In the mid to late 1980s, an interesting and seemingly revolutionary less-lethal control device entered the law enforcement scene. It was the Nova Stun XR5000: a compact, lightweight electronic stun gun. And it was touted as being capable of incapacitating violent, resistive suspects by providing a 50,000-volt shock. However, it wasn’t long before word got around that the Nova XR5000 stun gun lacked effectiveness. TASERs, though developed in the 70s, weren’t introduced to law enforcement until the 1990s. There are still a variety of stun guns and TASERs on the market. What are the major differences, and how do you choose which is right for you?

Contact Stun Devices

Any contact stun device, such as the Nova XR5000, passes an electrical current between two electrodes at the end of the device. In order to deliver the current to a resisting suspect, the electrodes have to be in contact with the suspect. According to the original Nova XR5000 instructions, the electrodes had to be held in place against the suspect’s solar plexus for 3 to 5 seconds to cause incapacitation.

But if someone comes at me with a stun gun, I’m not going to just stand still and allow it to be pressed against me without a fight. Neither would criminals trying to avoid jail time. Without additional officers to pin a suspect to the ground, this stun gun couldn’t deliver the necessary electricity to incapacitate. And the required time on target isn’t the only problem in terms of contact stun gun effectiveness.

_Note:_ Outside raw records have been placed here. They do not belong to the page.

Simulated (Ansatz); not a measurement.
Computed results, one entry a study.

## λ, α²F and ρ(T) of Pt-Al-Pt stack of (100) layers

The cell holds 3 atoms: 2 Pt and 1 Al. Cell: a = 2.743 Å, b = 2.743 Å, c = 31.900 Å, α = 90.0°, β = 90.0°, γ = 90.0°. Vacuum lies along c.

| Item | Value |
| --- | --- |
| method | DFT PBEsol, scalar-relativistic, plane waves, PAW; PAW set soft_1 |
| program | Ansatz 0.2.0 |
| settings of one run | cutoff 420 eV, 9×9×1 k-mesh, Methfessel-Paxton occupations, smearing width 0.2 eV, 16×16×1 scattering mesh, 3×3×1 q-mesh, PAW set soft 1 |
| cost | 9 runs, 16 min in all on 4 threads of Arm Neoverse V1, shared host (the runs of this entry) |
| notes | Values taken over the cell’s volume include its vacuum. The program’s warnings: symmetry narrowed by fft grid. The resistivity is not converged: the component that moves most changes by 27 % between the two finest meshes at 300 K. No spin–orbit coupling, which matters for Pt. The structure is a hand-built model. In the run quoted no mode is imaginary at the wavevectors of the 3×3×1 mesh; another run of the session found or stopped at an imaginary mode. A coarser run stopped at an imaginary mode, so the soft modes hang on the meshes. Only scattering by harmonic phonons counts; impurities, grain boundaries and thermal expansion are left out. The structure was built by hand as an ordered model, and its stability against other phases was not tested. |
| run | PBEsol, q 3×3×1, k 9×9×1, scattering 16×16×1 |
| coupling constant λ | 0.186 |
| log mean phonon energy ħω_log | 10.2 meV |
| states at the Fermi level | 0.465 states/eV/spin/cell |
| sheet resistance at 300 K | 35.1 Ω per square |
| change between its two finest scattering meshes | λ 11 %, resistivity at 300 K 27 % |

The distance between the two electrodes on the Nova XR5000 is only 2 inches. That’s the maximum distance the electricity travels when the switch is activated. The visible warning arc travels ¾ of an inch. At best, the current doesn’t penetrate any deeper into the skin than the 1/8 inch of the probes, so muscles aren’t affected. As such, a contact stun gun is only effective to the point the receiver feels enough pain to be compliant.

According to deputies who used the stun gun, it wasn’t incapacitating suspects. What they did see was suspects getting angry and fighting even harder, especially those who were inebriated. After only two years in the field, the NOVAs were withdrawn from service, eventually to be replaced by the far more effective TASER.

Civilian Use

Contact stun devices designed for civilian use still have some merit. In February 2021, I tested the Five Million Volt Night Watchman Flashlight/Stun Baton from Bud K. It has a very high degree of intimidation when you activate it because the electric arc is VERY loud and very bright. Less committed attackers, including most dogs, fear electricity and don’t want to be shocked. The solidly built Night Watchman doubles as an impact weapon and a flashlight, making it a great walking companion. It is priced around $40. Like all contact stun guns, the Night Watchman won’t cause incapacitation. But the extended length increases usability due to being able to keep attackers at a distance. If you select a contact stun device, stay away from tiny products that are disguised as something else.


The primary difference between a TASER and a contact stun gun is the distance at which they can be used. The TASER shoots two darts, or probes, like miniature harpoons. These are connected by thin wire back to the TASER cartridge. The current is transported down the wire and can, in fact, cause incapacitation. But there is a big if.

The effective practical range for civilian devices is between 10 to 12 feet, depending on the device. This gives a probe spread of about 12 to 15 inches for the electricity to course through. The probes deliver the electrical current into the muscles, causing them to lock or twitch. The back, thighs and buttocks are the ideal target area as they have the most muscle mass. And the TASER current actually pulses, which compounds the effect. But if the probes impact too closely together, the incapacitation effect becomes limited.

I’ve deployed TASERs during arrest and control classes over the years on a couple hundred police cadets who volunteered to receive the full five-second law enforcement exposure. Some civilian TASER models run for 30 seconds to allow time for victims to get away. The tests were conducted in a gymnasium under tightly controlled conditions, against cadets wearing gym shorts and T-shirts. Under those conditions, the TASER never failed to incapacitate the cadets for the full five seconds of the exposure. Recovery after exposure was immediate.

Important to keep in mind, the TASER isn’t deployed under those ideal conditions in real life. Just like with any weapon — even firearms — TASER’s effectiveness degrades under real-life conditions, which are far less orderly than those during training.

Even if the probes fail to hit the intended target area, you can still use the TASER as a contact stun gun after firing the probes.

Civilian Use

Today, there are seven different TASER models available for civilian purchase, including a contact stun gun/flashlight. The lower-priced TASERs are single-shot designs but reloadable. Prices range from $129.99 for the rechargeable Strikelight contact stun gun to $1,599.99 for the two-shot TASER 7Q. At $399, the single-shot TASER Pulse is the best option in terms of price, operation and concealability. Read all the info on the TASER website before purchasing.

Stun Guns or TASERs?

I can’t declare one better than the other. Contact stun guns and TASERs are distinctly different in terms of operation, price and potential effectiveness. With the pros and cons laid out, the type that works best for you will likely be the one you can afford and the one that you are most likely to have with you when needed. The most expensive models are quite large and are best suited for home or business defense. But before you make a final decision, make sure that any such electronic self-defense device is legal in your state and local jurisdiction.